Prior to the real questions, I was asked to introduce myself and my research in 5 minutes.

Here are the three lines of questioning I experienced. Note you won’t gain anything by preparing to answer these specific questions. Everyone experiences different questions. The purpose of sharing these questions is to help you assess the overall difficulty of the exam and understand how the line of questioning evolves.

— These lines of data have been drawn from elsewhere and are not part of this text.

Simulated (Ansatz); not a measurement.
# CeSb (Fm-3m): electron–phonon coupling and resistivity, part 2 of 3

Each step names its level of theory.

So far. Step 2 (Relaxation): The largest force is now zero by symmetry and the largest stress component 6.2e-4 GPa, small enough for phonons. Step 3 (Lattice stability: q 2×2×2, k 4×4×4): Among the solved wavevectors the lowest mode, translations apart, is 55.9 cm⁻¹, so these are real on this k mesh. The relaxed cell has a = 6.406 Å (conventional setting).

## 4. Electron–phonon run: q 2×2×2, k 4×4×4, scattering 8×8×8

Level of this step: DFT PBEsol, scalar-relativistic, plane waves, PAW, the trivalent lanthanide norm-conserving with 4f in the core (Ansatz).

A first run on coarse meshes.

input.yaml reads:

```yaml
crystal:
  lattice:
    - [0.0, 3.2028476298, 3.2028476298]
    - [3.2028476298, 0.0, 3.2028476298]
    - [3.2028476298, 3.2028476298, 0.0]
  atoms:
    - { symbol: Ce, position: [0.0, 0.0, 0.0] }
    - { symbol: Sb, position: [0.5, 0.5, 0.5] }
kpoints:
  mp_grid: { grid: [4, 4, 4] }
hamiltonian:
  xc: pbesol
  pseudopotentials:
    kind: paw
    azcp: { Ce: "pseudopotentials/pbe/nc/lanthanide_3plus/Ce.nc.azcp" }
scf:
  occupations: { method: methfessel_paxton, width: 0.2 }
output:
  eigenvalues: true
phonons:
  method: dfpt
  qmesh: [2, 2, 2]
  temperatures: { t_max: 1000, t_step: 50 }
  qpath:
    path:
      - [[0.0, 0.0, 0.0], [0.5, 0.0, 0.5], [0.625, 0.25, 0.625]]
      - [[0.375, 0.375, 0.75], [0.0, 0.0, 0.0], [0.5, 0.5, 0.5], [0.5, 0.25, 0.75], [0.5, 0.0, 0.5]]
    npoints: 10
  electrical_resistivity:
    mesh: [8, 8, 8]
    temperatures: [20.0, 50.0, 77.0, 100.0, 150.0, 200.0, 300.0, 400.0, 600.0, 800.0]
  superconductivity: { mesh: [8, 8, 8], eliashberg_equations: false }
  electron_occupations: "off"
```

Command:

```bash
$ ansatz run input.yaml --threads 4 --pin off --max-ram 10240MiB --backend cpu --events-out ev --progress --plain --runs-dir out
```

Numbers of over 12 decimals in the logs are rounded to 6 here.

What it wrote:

  1. Explain what happens electrically when your heart beats.
    1. Draw the ECG waveform.
    2. Explain how the ECG records electrical activity from the heart.
    3. Write an algorithm to determine heart rate from ECG data in real-time.
    4. What is the appropriate frequency to measure the QRS complex?
    5. Describe a different way of doing q1.3.
    6. How do you accomplish q1.3. in the presence of noise?
  2. Tell me what you know about active transport of cargo inside of a cell.
    1. Describe the forces involved, conceptually and mathematically.
    2. What happens to the complex in the presence of charged molecules?
    3. Vesicles actually connect to the dynein-kinesin complex via a tether. How does this tether change your model?
  3. Why is experimental design important?
    1. How many subjects do you need to do an experiment?
    2. Describe beta in the power calculation.
    3. What is the definition of false negative?

Suggestions

  • Know fundamental topics in your field. I studied cardiac physiology, Nyquist theorem, Fourier transform, etc.
  • Practice answering questions in front of a group. The questions are not too technically complex. The challenge lies in not knowing specific questions in advance.
  • Use the whiteboard.
  • After you are asked a question, summarize and repeat the question to ensure clarity.
  • When you finish answering, summarize your long answer in a short sentence.
  • Pause occasionally to solicit feedback from the committee.
  • Do not stress out. Just prepare. Enjoy the fact that preparation contributes to your knowledge in your field of research. Most faculty want you succeed. Their goal is not to kick you out or humiliate you.